An asteroid the size of a jumbo jet is about to buzz Earth, and you can learn all about the historic close encounter in a webcast this evening (May 14).
The near-Earth asteroid 2010 WC9, which is thought to be between 125 feet and 390 feet (38 to 119 meters) wide, will get within 126,000 miles (203,000 kilometers) of Earth tomorrow evening (May 15) — about half the distance between our planet and the moon. It’s rare for such a big space rock to get so close, astronomers have said.
To mark the occasion, the astronomy broadcasting service Slooh will host a live webcast tonight at 8 p.m. EDT (0000 GMT on May 15). You can also watch the webcast on Space.com, courtesy of Slooh. [Photos: Asteroids in Deep Space]

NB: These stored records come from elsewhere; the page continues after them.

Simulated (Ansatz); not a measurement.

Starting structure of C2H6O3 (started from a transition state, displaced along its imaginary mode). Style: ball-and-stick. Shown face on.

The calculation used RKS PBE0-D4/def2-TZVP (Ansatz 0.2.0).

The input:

The webcast will feature live views of 2010 WC9 captured by four different telescopes at Slooh’s observatory at the Institute of Astrophysics of the Canary Islands, Slooh representatives said. In addition, Slooh astronomers Paul Cox and Paige Godfrey will discuss and answer viewer questions about the asteroid and its trajectory.
2010 WC9 was discovered in November 2010 and observed through December of that year. However, astronomers weren’t able to gather enough data to nail down the asteroid’s orbit at the time, and 2010 WC9 went off the radar for more than seven years. Astronomers didn’t spot the object again until just last week — and the “recovered” 2010 WC9 was initially thought to be a newfound space rock, according to EarthSky.org.
Scientists now know that 2010 WC9 completes one orbit every 1.12 years, during which it gets as close to the sun as 0.78 AU and as far away as 1.38 AU. (One AU, or astronomical unit, is the Earth-sun distance — about 93 million miles, or 150 million km.)
Even if 2010 WC9’s actual size were close to the maximum estimate, the space rock wouldn’t pose an existential threat to humanity; only space rocks about 0.6 miles (1 km) wide or larger are potential civilization-enders, NASA researchers have said. However, 2010 WC9 could still do quite a bit of damage on a local scale if it were on a collision course with Earth (which it’s not, for the foreseeable future). For perspective: The object that exploded over the Russian city of Chelyabinsk in February 2013, shattering thousands of windows and injuring about 1,500 people, was thought to be about 65 feet (20 m) wide.